Most of the year, Silicon Valley and Boston vie for the title of “entrepreneurial capital of America.” (Silicon Valley wins hands down, I think, but Boston, more and more, at least gives the valley a run for its money.) But for one week a year, I’d submit that the Midwest city of Oshkosh, Wisconsin rivals both the coasts for the amount of innovation and entrepreneurial passion on display.
The cause of that Midwest surge, of course, is the Experimental Aircraft Association convention that’s held in Oshkosh at the end of July every year. I just got back from a week at the show (hence the radio silence on this site … ), and once again, I was impressed, amazed, and even a little bit bemused at just how much inventor’s passion still exists in the world.
The most impressive example of that, this year, was the re-emergence of former Cirrus Design CEO Alan Klapmeier as a partner and CEO of a new aircraft company called Kestrel. I wrote a piece for The Atlantic this week about Klapmeier’s new venture, and what this development says about his passion and endurance (“The Second Act of Alan Klapmeier”). I was tempted to reprint the entire piece here, because I believe Alan’s story is every bit as compelling as that of Steve Jobs, if perhaps lesser known, because not as many people own airplanes as personal computers. But the story’s just a click away on the Atlantic site.
What makes Klapmeier so remarkable, among many other things, is that he is Exhibit A of resurrection after devastating defeat. What happens when you devote 22 years to making a dream come true, and then, after it actually does, it’s all taken away from you in a messy coup d’etat that also destroys your relationship with your co-founder/brother?  The levels and feelings of defeat, betrayal, pain and loss that come with that have to be nothing short of staggering. Literally.
I often wonder how humans get back up off the mat, after devastating loss or defeat. Not all do, of course. But regardless of what happens with the Kestrel company, Alan Klapmeier is an example of someone who has. With impressive style. As I noted in the Atlantic piece, I think at least part of the reason he has managed to do that is the passion he has for his vision of transforming aviation and making it a better, safer mode of personal transport. As I’ve often said, passion for what you do in life isn’t a luxury. It’s the thing that allows you the endurance to sustain hits–even really big hits–and prevail in the end. Or at least survive to wage another worthy fight, another day.
But at the Oshkosh show, the energy of passionate inventors, innovators, and entrepreneurs is everywhere you look. A missionary in South America has designed a flying dune buggy to combat washed out roadways in the Amazon. Several companies are working hard at cracking the code on more robust batteries, to make electric airplanes a reality. A group of MIT engineers are marketing a high-tech flying car with foldable wings. Even in this rough economy, several companies were displaying new airplane kits or production models. And in four gianormous exhibit buildings, booth after booth was exhibiting its newer, latest, and/or greatest ideas and products.

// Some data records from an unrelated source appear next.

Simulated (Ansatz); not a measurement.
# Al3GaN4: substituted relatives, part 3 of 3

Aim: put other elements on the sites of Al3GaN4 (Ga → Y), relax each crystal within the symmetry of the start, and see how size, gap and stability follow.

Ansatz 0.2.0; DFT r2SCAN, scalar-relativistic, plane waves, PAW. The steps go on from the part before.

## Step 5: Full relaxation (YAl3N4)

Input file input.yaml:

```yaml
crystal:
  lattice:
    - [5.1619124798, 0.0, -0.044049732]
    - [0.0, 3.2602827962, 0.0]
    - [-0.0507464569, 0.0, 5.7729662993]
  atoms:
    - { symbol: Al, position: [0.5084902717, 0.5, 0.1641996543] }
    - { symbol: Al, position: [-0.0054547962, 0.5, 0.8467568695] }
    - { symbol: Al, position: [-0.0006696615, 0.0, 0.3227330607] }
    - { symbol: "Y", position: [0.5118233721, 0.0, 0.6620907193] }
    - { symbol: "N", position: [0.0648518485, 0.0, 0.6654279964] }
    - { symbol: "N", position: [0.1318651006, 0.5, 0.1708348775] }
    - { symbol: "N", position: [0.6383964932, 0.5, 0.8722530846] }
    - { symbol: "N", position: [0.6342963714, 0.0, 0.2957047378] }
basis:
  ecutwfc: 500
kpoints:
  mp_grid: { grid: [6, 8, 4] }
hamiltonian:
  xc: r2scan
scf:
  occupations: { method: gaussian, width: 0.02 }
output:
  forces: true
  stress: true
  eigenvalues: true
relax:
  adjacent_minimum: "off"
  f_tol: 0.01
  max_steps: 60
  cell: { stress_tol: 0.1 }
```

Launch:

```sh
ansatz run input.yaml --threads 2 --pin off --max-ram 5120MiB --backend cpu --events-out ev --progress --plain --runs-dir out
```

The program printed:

Most entrepreneurial efforts fail. And many of the companies who were so eagerly and enthusiastically displaying their latest inventions and innovations at Oshkosh are struggling, financially. It has been a rough year or two in the aviation industry.
So what, I found myself asking as I walked through the aisles and past all the displays, gives all these people the guts, the energy, and the belief to keep putting new ideas and products out there? Especially after setbacks, or in rough economic time? Maybe some of them are naïve, but many of them know full well the challenges they’re up against. And yet, they persist.
I didn’t come up with an answer to that question while I was there, but I found myself encouraged, just by being in the company of such resilient dreamers, inventors, innovators and passionate innovators. Because somewhere in the midst of flying cars and dune buggies, electronic gizmos and self-folding ladder extensions lies a seemingly inextinguishable drive that I suspect has something to do with the human race’s survival, all these millennia.
It also makes the scenery a whole lot more interesting along the way.